The Story of the American Space Shuttle

A success and failure at the same time

The American Space Shuttle is arguably the most complex flying machine of all time. While it was revolutionary at the time of its initial design, many people believe it to have cost many more dollars and lives that it bargained for.

The Components of the Shuttle

The entire mechanism at launch is known as the Space Shuttle, but the spaceplane part of it is the Space Shuttle orbiter. Attached to the orbiter are two Solid Rocket Boosters, (SRB) and an external fuel tank.

The SRBs would be used to get the orbiter and fuel tank off the ground and increase their velocity, but after about two minutes they would fall down to earth and be recovered for later use. From then on, the external tank would provide the necessary fuel for the orbiter’s engines to propel the spacecraft into orbit. When there was no more fuel in the external tank, it would be dropped, to burn up in the atmosphere upon reentry. After that, the orbiter would go on its journey, usually ferrying cargo or people to the space station, launching a satellite, or doing some sort of experiment.

An image showing the different component of the shuttle —Image credit: NASA

The True Cost of the Space Shuttle

The Space Shuttle was publicly announced by NASA on September 17, 1976. It was publicized as a low-cost way to easily get from earth to space and back. NASA said there would be 2–4 shuttle flights per week, between the 5 shuttles that would be actively flying. In actuality, the flights only took place every 2–4 months, with there being constant maintenance for sometimes years on end in between individual flights.

NASA ended up spending nearly ten times as much as what they originally were planning throughout the thirty years operating the program. Adjusted for inflation, the total price of the program as a whole was around $200 billion. NASA reportedly said there would be an average failure rate of 1 in every 1,000 launches. However, in the end there was a failure rate of 1 in every 67.5 launches.

A side by side comparison of the 5 shuttles that flew in earth orbit —Image credit: Brian Hoover

Why it Was Criticised

In total there were six different Space Shuttles made, five of which flew into space. The first one made, Enterprise just did test flights on earth, it never flew in space. The other five shuttles were Columbia, Challenger, Discovery, Atlantis, and Endeavour.

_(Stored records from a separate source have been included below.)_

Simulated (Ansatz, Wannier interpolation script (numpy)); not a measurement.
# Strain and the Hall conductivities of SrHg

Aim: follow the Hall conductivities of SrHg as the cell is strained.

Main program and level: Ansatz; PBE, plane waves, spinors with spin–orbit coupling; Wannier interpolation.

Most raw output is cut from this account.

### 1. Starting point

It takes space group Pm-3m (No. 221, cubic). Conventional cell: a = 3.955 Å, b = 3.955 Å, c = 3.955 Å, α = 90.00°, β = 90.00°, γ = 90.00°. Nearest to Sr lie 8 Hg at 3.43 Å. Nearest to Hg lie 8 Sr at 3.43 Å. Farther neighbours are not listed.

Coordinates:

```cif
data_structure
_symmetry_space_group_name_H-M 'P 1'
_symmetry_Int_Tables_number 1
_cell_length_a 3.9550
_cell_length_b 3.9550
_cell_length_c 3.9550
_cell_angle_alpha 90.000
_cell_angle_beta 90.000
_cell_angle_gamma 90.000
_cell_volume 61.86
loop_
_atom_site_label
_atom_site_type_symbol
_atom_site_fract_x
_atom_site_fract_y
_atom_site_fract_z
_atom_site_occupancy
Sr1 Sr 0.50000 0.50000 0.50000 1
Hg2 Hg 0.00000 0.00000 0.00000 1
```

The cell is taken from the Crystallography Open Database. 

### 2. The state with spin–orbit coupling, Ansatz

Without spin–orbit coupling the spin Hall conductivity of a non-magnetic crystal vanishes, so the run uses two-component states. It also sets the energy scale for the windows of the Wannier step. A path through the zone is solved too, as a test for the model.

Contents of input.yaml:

The Space Shuttle Endeavour being constructed —Image credit:

Many former NASA officials now say the Space Shuttle program was plagued with problems from the beginning. To try to keep on track with what their expectations were for frequency of launches, some shuttles were hastily prepared and maintenanced without proper safety protocol, which many people believe is what led to the disaster of the Challenger and Columbia shuttles.

The Challenger Disaster

For a little bit of backstory, NASA hired originally hired a company called Thiokol to manufacture the SRBs for the shuttle. After the first few flights were a success, NASA engineers started noticing something strange when they examined the SRBs recovered after a launch.

To hold the massive SRBs together, there was tubing on the inside to create a seal. However, after the first few launches they noticed the first of two layers in the seal starting to corrode. They made some temporary fixes and Thiokol got to work improving the design. Unfortunately, they could not fix the problem fully, and many engineers wanted to stop the program for a long period of time to further assess the issue, NASA officials overruled them to adhere to the strict schedule of launches set by the government, seeing as how they were already months behind.

The Challenger explosion — Image credit: Wikipedia

On January 28, 1986 the Space Shuttle Challenger was set to take off. The night before had been a severely cold and wet night, and many engineers were worried about the safety of the astronauts on board. Reportedly, a few Thiokol engineers attempted to contact NASA at the last minute to tell them that the conditions were not safe to launch, but either the message didn’t get there in time or NASA ignored it. When Challenger launched it seemed fine at first, but 73 seconds in, NASA lost communications with the crew and the shuttle was blown up by a huge reaction that was most likely caused from the corrosion of the sealing in the SRBs combined with the cold and wet environment.

The Positives of the Space Shuttle Program

While the Space Shuttle program did have its fair share of issues, it still did some amazing things. The shuttles brought countless capsules into orbit that greatly helped in the construction of the International Space Station, paving the way for many groundbreaking scientific experiments to come. The shuttles have also launched and repaired satellites in orbit. The Space Shuttle program will never be forgotten. While it may be looked on as a failure or waste of money by some, the overall good it has done for science, space exploration, and humanity as a whole is truly unrivaled. We can only hope that something as revolutionary as the Space Shuttle program is around in the future.